Gorgeous! Ruth St. Denis headdress in Denishawn costume show 1

The headdress from Ruth St. Denis’s 1919 Chinese-inspired “Kuan Yin,” with buttons, feathers and artificial pearls. credit David Dashiell for the New York Times.

Dance writer Gia Kourlas writes in the New York Times about an exhibit of 30  costumes worn by Denishawn dancers under the aegis of Ruth St. Denis and Ted Shawn. The costumes, as well as other collateral, were long stored in trunks at Jacob’s Pillow. Several were at UCLA, ostensibly in the Collection of Ruth St. Denis which is archived there.

The modern dance tree has abundant roots, and two of its thickest and oldest belong to Ruth St. Denis and Ted Shawn. Their Denishawn company and school in Los Angeles, which lasted from 1914 to ’29, toured the world with a new spirit of dance — barefoot and weighted, exotic and spiritual. They were celebrities of their day. Their costumes were often extravagant and the opposite of Coco Chanel’s dictum: “Before you leave the house, look in the mirror and take one thing off.” That was the cue, at least for St. Denis, to add another bauble.

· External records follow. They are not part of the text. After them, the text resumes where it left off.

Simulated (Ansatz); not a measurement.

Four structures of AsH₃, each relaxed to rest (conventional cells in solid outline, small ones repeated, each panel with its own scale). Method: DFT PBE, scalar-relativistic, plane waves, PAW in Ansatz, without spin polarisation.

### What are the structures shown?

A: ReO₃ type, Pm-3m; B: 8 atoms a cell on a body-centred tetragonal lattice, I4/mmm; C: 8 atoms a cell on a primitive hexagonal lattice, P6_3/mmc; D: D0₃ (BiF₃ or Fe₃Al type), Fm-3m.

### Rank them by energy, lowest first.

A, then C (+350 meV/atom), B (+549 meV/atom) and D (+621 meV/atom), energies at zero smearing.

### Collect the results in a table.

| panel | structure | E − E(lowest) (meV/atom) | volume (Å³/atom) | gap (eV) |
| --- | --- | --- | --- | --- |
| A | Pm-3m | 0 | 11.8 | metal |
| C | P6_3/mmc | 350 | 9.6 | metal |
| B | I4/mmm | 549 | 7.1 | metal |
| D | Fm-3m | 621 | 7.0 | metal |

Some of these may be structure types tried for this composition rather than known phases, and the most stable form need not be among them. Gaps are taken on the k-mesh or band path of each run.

Read more in the New York Times.

Fascinating to see this heavily beaded headdress. Jack Cole, who danced in the company’s final years, was handy with a needle as well. Our friend in Los Angeles, the Hollywood choreographer Miriam Nelson, remembered Cole in an interview. “Going by his dressing room, the door was open,” Miriam told me. “And he was always sewing more beads on his costume.”

“Dance We Must: Treasures From Jacob’s Pillow, 1906-1940” | Williams College Museum of Art | June 29 – Nov 11

One comment on “Gorgeous! Ruth St. Denis headdress in Denishawn costume show

  1. Patrick Scott Jun 26,2018 3:01 pm

    Many years ago when I was a set and costume designer very active in the dance world, my assistant Charlotte Adair was working at UCLA. Her job was to carefully clean and prepare the Ruth St. Denis costumes from the dancer choreographer’s trunks for a new archive. A picture of Ted Shawn in an audacious Egyptian get-up found in a book in my high school’s library inspired me to try to reproduce it. This “making it up with no experience or guidance” version of Ted Shawn’s headress was made from thin balsa wood on a cockamamie skullcap made with paper mâché and plaster!!! Very heavy. Some years later when I told Center Theater Group that I had experience as a milliner (they were desperate, as Charlton Heston’s “A Man for All Seasons” was soon to be mounted) it wasn’t a total lie! This NY Times piece is a wonderful story that rings so many bells.

    Apparently it did the same for Francisco Martinez, who wrote on my Facebook page when I posted the above:
    “About 15 years or more ago, I met in Ojai Anne Ducet. What started out as a conversation of dance teachers turned into that her sister, Germaine Ballou, was my first ballet teacher in Manhattan Beach. Anne and her sister danced with Denishawn. At the time we met she was 80 yrs. old and invited me to her home so I can see her collection of Denishawn memorabilia. I went to her house and was taken to the holy room. My mouth dropped to the floor when I saw very large original posters of the company on their tour to the East. She showed me programs, costumes, head pieces; one after the other leaving me in that state of “I am witnessing dance history” before my eyes state of mind. We communicated through the years via snail mail, (I still have 3 of the letters from her), paid her subsequent visits. I suggested that she should have all of the programs and poster treated so they wouldn’t decay. She said that she didn’t think anyone would be interested in her collection. I said I beg to differ. On one of those visits she asked me if I would be interested in taking all of her collection. I said I would, but that I would find a place that could house these important elements of the Denishawn Company. I didn’t hear from her from her for a while and on one of my visits to Ojai I stopped by her house only to find a “For Sale” sign in front of it. I asked around and was told that Anne had passed away. I asked about her collection and a close friend of hers told me that her son got rid of everything. This broke my heart because what I saw was authentic memorabilia of an important historical period. She is buried in a cemetery in the city of Ventura. Sorry for the length of this via this format, but I just wanted to share with you. Thank you for posting the article.”